'Inception': Christopher Nolan's Dreamy New Movie

Joseph Gordon-Levitt stands, with Leonardo DiCaprio to his left, in a scene from 'Inception.' Warner Bros/Everett Collection

Leonardo DiCaprio and friends are ninjas of the subconscious, dashing through the landscape of other people's dreams, in Christopher Nolan's Inception. This endlessly fascinating swirl of a film could have come only from Nolan, who blends the cerebral twistiness of Memento (his thriller that moves backward in time) with the spectacular action of his Batman megahit, The Dark Knight. DiCaprio, as a thief-for-hire named Cobb, doesn't merely skulk around sleeping minds, pilfering strangers' secret thoughts. He and his team, complete with architect, actually construct the dream worlds they'll enter, with streets that can rise up and become walls—the city as Murphy bed—or, if things go wrong, a train roaring through city traffic. You may get a headache keeping up with the plot as Cobb tries to plant a new idea in a man's brain; stealing thoughts is simple, but adding one is a risky operation involving a dream within a dream within a dream. Even as you tick off the film's overload of references, though—a Matrix here, a James Bond there—the amazing effects and Cobb's quest carry you along.

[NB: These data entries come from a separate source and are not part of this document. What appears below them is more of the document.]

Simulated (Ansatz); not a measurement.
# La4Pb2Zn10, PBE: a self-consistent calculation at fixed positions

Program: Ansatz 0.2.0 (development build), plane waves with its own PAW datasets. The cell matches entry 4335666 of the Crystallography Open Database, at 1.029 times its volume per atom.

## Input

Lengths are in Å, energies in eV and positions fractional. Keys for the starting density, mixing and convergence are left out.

But Nolan is the brainiest of Hollywood directors, and Inception is more than the ultimate "it was all a dream" movie. It is the most sophisticated in a year of splashy screen events about parallel worlds, in which characters enter alternate realities and return with some solution to personal and often global problems. Cobb's dangerous assignment is meant to save the world from an energy conglomerate. Avatar's hero goes to Pandora, falls for its nature-loving people, and learns to value the environment. The characters on Lost travel sideways to other times and places in what seems an attempt to escape the island, but turns out to be a way to save their own souls. Even Tim Burton's Alice in Wonderland transforms Lewis Carroll's story into a journey of self-discovery fit for the 21st century. The movie's Alice is a 19-year-old who returns from Wonderland realizing she doesn't have to marry the smug gentleman her family selected; she can head out to sea and open a trade route to China instead.

These films, not radical-minded indies but among the most expensive and popular onscreen, suggest that reality is so fraught and problematic that we need to go elsewhere—out of this world or deep into our minds—to see things clearly. They evoke a Wizard of Oz parallel dimension ("You're not in Kansas anymore, you're on Pandora," the villainous colonel in Avatar warns), but their lessons are more political than "There's no place like home." Cobb is hired by a businessman (Ken Watanabe) to plant a thought in the brain of a rival (Cillian Murphy). The new idea: the rival must break up the conglomerate he is about to inherit, which is poised to control half the world's energy and become, as one character puts it, "a new superpower." A too-powerful energy company? Nolan's astute and prescient observation seems like eyes-open common sense in these BP-weary days.

As his plot mirrors world events, Nolan also gives his story an old-school human heart. Cobb's personal mission is to clear his name of a crime so he can stop racing around visually stunning locations (Paris, Tokyo, Tangiers) and return to his children in Los Angeles. The sci-fi gloss and gizmos are not the point. A machine in Inception lets its characters share dreams, and Avatar suspends humans in pod-beds while their brains inhabit Na'vi bodies, but Victorian Alice simply tumbles down a rabbit hole to the same effect: to be set loose in the free-floating land of the unconscious and come back improved. Putting on armor and slaying the Jabberwocky lets Alice return to her reality ready to claim her independence and power.

On the most superficial level, these alt-universes offer audiences the appeal of an easy fix; maybe we can dream our troubles away, just as Avatar's Jake and Lost's Locke can leave their wheelchairs behind and walk on Pandora and the island. More specifically, Avatar places its hope in science and ethics, Lost offers loosey-goosey spirituality, and Alice a familiar proto-feminism. Inception looks for solutions in the tougher realm of the unconscious. Yes, that's dizzying. Ellen Page, as the architect on Cobb's team, is saddled with thankless dialogue like "Wait, whose subconscious are we going into exactly?" (A sure laugh line.) But the complications are also a measure of Nolan's daring and his career-long obsession with control. Memento's hero, with acute short-term memory loss, tries to hang on to fleeting thoughts; Batman tames the chaos of Gotham. Raising those stakes, the characters in Inception try to control what is by nature uncontrollable: the unconscious. It's odd that a movie about disciplining thoughts is so over-the-top undisciplined, indulging its set-piece action at the expense of coherence. But at least there are ideas at play here and in the other parallel-world films, as they capture a cultural moment.

The moment they capture most directly, though, may drift in from two years ago, when these movies were still in the works and the Obama campaign was channeling hope for change and a brighter future. These films may be reminders that, even in the face of harsh political reality, indulging our imaginations is still the best way to find fresh solutions. Or, in a more dismal and timely reading of Inception: it might take a brain transplant to solve our energy problems.